One year after a law expanded parole eligibility to more people incarcerated in Mississippi prisons, the state’s parole grant rate has declined by more than a third, a sign criminal justice reform advocates say shows the law isn’t being fully implemented.
Senate Bill 2795, known as the Mississippi Earned Parole Eligibility Act, became law in July 2021 with the goal of giving more people the opportunity to be heard by the Mississippi Parole Board and potentially be released from prison. As a result, about 5,700 additional people are expected to become parole eligible within the next five years, according to an estimate in the Corrections and Criminal Justice Oversight Task Force’s January report.
FWD.us, a criminal justice and immigration reform group, supported SB 2795. Once the law was implemented, results were encouraging; the parole grant rate climbed and the prison population rate declined to its lowest point in more than 20 years, the group said.

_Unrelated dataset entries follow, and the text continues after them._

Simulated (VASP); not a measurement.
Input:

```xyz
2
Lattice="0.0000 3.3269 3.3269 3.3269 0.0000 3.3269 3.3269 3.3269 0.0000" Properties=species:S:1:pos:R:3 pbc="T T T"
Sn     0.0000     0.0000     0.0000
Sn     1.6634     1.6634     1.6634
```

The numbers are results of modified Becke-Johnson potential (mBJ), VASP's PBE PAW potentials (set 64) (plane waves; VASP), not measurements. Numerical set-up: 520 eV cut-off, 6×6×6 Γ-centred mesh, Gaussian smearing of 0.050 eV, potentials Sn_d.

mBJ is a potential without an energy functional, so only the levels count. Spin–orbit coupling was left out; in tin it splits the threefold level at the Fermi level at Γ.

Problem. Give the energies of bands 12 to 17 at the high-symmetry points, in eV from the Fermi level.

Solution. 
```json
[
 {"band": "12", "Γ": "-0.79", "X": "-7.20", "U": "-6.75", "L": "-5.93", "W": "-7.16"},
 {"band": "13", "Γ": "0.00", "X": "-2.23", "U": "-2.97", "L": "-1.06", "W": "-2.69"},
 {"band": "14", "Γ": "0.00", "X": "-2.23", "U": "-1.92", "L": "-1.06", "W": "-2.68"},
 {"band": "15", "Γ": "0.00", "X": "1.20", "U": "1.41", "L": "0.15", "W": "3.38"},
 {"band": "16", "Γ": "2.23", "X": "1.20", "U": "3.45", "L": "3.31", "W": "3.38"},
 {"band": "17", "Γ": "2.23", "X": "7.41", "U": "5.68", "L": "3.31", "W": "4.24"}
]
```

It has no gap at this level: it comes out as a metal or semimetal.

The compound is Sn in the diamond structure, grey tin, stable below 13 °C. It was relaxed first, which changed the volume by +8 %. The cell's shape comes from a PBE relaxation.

By November 2021, the parole grant rate reached a high of 93% and the board held over 1,000 parole hearings, according to numbers from the Mississippi Department of Corrections obtained by Mississippi Today. But soon after, parole rates and hearings began dropping each month. In July 2022, the most recent data available, the grant rate was 40% and the board held 633 hearings.
“Parole grant rates have fallen by more than half, reducing the incentives of people in Mississippi’s prisons to participate in programs and prepare to safely reenter society,” FWD.us State Director Alesha Judkins said in a statement to Mississippi Today.
Judkins said parole is an evidence-based policy that gives people second chances, reunites them with their families and community and curbs taxpayer spending. It is also a way to address Mississippi’s long prison sentences.
Parole Board Chair Jeffery Belk stepped into his role at the beginning of the year, around the time the board was coming down from working through a wave of hearings spurred by parole eligibility expansion taking effect.
He said the board is aware that since he’s become chairman, the parole grant rate has fallen. Belk said the numbers don’t dictate decisions, and the board looks at a range of available information to decide whether to grant parole.
“I would rather have the numbers be true and accurate and go back and look at them then just ‘we did whatever we did to get the numbers down’ mentality,” he said during an interview with Missisisppi Today.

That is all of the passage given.